Then, a year ago, came the Ukraine war.

As energy prices rocketed, this gave a second leg to the cost of living crisis and already intense price competition among Britain’s Big Four grocery chains – Tesco, Sainsbury’s, Asda and Morrisons. 

What no one had anticipated was the aggressive expansion of the German no-frills chains Lidl and Aldi, with apparently limitless funds to grow market share.

The outcome is a financial and commercial disaster. Rocketing interest rates undermined the rationale of a debt-fuelled deal. 

It paid £593million of interest in the year to October 2022, leaving nothing in the kitty for the proposed expansion.

Instead of accumulating assets through potential forecourt deals, Morrisons has been required to jettison them – and a £201million annual profit before the public-to-private buyout has been turned into a whopping loss of £1.5billion.

Reporting periods and the units involved may not be strictly comparable. But there is no mistaking direction of travel.

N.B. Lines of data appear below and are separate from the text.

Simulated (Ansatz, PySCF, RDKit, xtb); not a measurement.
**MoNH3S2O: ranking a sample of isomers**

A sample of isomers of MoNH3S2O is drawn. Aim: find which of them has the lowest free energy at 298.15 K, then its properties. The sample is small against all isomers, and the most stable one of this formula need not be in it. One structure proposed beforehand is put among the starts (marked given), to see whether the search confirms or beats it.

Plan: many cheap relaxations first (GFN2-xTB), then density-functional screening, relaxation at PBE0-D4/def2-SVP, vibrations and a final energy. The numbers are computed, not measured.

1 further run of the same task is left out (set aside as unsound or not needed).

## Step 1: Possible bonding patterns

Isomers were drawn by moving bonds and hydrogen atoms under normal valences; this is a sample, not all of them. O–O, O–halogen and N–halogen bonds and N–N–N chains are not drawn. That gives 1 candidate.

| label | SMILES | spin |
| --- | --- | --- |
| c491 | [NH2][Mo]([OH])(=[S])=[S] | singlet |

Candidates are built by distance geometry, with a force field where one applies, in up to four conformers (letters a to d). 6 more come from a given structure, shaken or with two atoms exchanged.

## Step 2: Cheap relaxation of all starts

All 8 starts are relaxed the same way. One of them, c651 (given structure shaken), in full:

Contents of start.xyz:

Swelling interest rate charges and rising production supply costs meant that Morrisons, in spite of superior meat, fish and produce from its farms, factories and fishing fleet, lost market share, with Aldi and Lidl the winners.

If the timing is right, private equity, with its accounting data and marketing skills, has shown its ability to reposition enterprises and add enormous value.

Data service Refinitiv, F1 motor racing and Worldpay all come to mind.

There have also been horrendous outcomes. Private equity ownership contributed to the destruction of Debenhams.

Guy Hands’ badly timed takeover of EMI (in the eye of the great financial crisis) led to the Balkanisation of the UK’s greatest music production company.

And Blackstone’s in-and-out ownership of Southern Cross profited its investors and left care home residents high and dry. Morrisons is the latest addition to a disturbing parade of spoilt and destroyed enterprises.

Wilson lament

One would expect nothing less of Legal & General chief executive Nigel Wilson than to go out with a bang.

Not satisfied with generating £1.9billion of new cash in 2022 and lifting the dividend, Wilson has some sombre words for the Tories ahead of next week’s Budget.

He decried the perpetual drift of quoted firms from the City to New York and Europe, and expressed frustration at the UK’s low-growth, low-productivity economy.

Wilson has done his fair share to use L&G’s strong balance sheet to back innovation, with the Helix centre in Newcastle and development deals with Oxford University. He has set a sparkling example for the rest of the UK’s defensive-minded asset managers.

L&G’s badly judged association with the liability-driven investments at the core of last Autumn’s gilts market meltdown was a rare misstep. Everyone makes mistakes.

Audit trail

We are still awaiting the birth of the Tories’ new statutory Audit, Reporting and Governance Authority.

That has not stopped its ineffectual predecessor, the Financial Reporting Council (FRC), from toughening up its act post the Carillion collapse.

Its latest target is auditor PwC, which has been fined (its fourth since June 2022) over sloppy audits at engineer Babcock.

FRC activism has been seen recently at newbie financial group Revolut.

Better to act pre-emptively rather than after the Lord Mayor’s show.